Step 1: Prepare the Potatoes for Baking (First Bake)

  1. Preheat Oven to 400°F (200°C): Start by preheating your oven to 400°F (200°C). This temperature is ideal for baking potatoes, ensuring they cook through evenly and develop a crispy skin without burning.
  2. Wash and Dry Potatoes: Thoroughly wash the Russet potatoes under cold running water to remove any dirt or debris. Scrub them gently with a vegetable brush if necessary. Pat the potatoes completely dry with a clean kitchen towel or paper towels. Drying the potatoes is crucial for achieving crispy skins, as excess moisture can lead to steaming instead of baking.
  3. Prepare Potato Skins: Using a fork, pierce each potato several times. This allows steam to escape during baking, preventing the potatoes from exploding and ensuring even cooking. In a small bowl, combine the 4 tablespoons of olive oil, 1 teaspoon of salt, and ½ teaspoon of black pepper. Mix well to combine.
  4. Coat Potatoes with Oil Mixture: Place the dried potatoes on a baking sheet. Using your hands or a pastry brush, generously rub the olive oil mixture all over the potatoes, ensuring every part of the skin is coated. This oil coating is what will give you those beautifully crispy skins.
  5. Bake Potatoes: Place the prepared baking sheet in the preheated oven and bake for 45-60 minutes, or until the potatoes are easily pierced with a fork and feel soft when gently squeezed. The baking time will vary depending on the size of your potatoes. Start checking for doneness around 45 minutes and adjust the time accordingly.

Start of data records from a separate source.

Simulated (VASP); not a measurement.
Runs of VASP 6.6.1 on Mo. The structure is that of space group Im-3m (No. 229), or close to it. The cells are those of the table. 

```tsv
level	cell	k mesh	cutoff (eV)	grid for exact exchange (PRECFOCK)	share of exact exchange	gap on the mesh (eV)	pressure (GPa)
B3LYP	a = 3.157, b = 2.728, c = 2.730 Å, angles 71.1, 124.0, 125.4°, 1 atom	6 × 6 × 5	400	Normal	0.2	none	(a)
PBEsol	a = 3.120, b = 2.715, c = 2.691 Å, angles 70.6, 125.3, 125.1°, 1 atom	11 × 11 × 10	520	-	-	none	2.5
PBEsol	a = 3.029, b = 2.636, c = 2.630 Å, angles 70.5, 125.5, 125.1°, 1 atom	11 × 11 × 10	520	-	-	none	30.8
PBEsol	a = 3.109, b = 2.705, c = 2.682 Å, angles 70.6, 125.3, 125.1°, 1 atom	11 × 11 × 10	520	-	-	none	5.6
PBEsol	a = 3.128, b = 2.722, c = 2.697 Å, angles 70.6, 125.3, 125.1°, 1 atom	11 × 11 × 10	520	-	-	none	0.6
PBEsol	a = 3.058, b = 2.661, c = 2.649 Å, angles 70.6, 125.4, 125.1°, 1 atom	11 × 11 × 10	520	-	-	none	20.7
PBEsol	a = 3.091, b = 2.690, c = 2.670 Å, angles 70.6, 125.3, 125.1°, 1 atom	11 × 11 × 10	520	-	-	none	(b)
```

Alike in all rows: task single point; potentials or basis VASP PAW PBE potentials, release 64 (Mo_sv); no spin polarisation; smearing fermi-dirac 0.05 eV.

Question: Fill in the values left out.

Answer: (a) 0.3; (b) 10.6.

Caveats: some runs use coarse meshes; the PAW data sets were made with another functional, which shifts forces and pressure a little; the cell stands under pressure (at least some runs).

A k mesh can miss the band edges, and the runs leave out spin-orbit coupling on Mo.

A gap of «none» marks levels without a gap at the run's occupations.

Step 2: Prepare the Potato Filling

  1. Cool Potatoes Slightly: Once the potatoes are baked, carefully remove them from the oven and let them cool slightly until they are cool enough to handle but still warm. This will make them easier to scoop out and mash.
  2. Cut Potatoes in Half: Using a sharp knife, carefully cut each baked potato in half lengthwise.
  3. Scoop out Potato Flesh: Using a spoon, carefully scoop out the flesh of each potato half, leaving a thin shell of potato skin intact. Try to leave about ¼ inch of potato flesh attached to the skin to provide structure and prevent the skins from becoming too thin and fragile. Place the scooped-out potato flesh into a large mixing bowl.
  4. Mash Potato Flesh: Using a potato masher or a fork, mash the scooped-out potato flesh until it is smooth and mostly lump-free. You can also use a ricer for an even smoother texture if desired.
  5. Add Filling Ingredients: To the mashed potatoes in the bowl, add the softened cream cheese, sour cream, shredded cheddar cheese, milk, and chopped green onions. Season with salt and pepper to taste. Remember that you already salted the potato skins, so taste the filling and adjust the seasoning accordingly.
  6. Combine Filling Ingredients: Using a hand mixer or a spoon, mix all the ingredients together until they are well combined and the filling is smooth, creamy, and evenly distributed. Ensure the cream cheese is fully incorporated and there are no lumps.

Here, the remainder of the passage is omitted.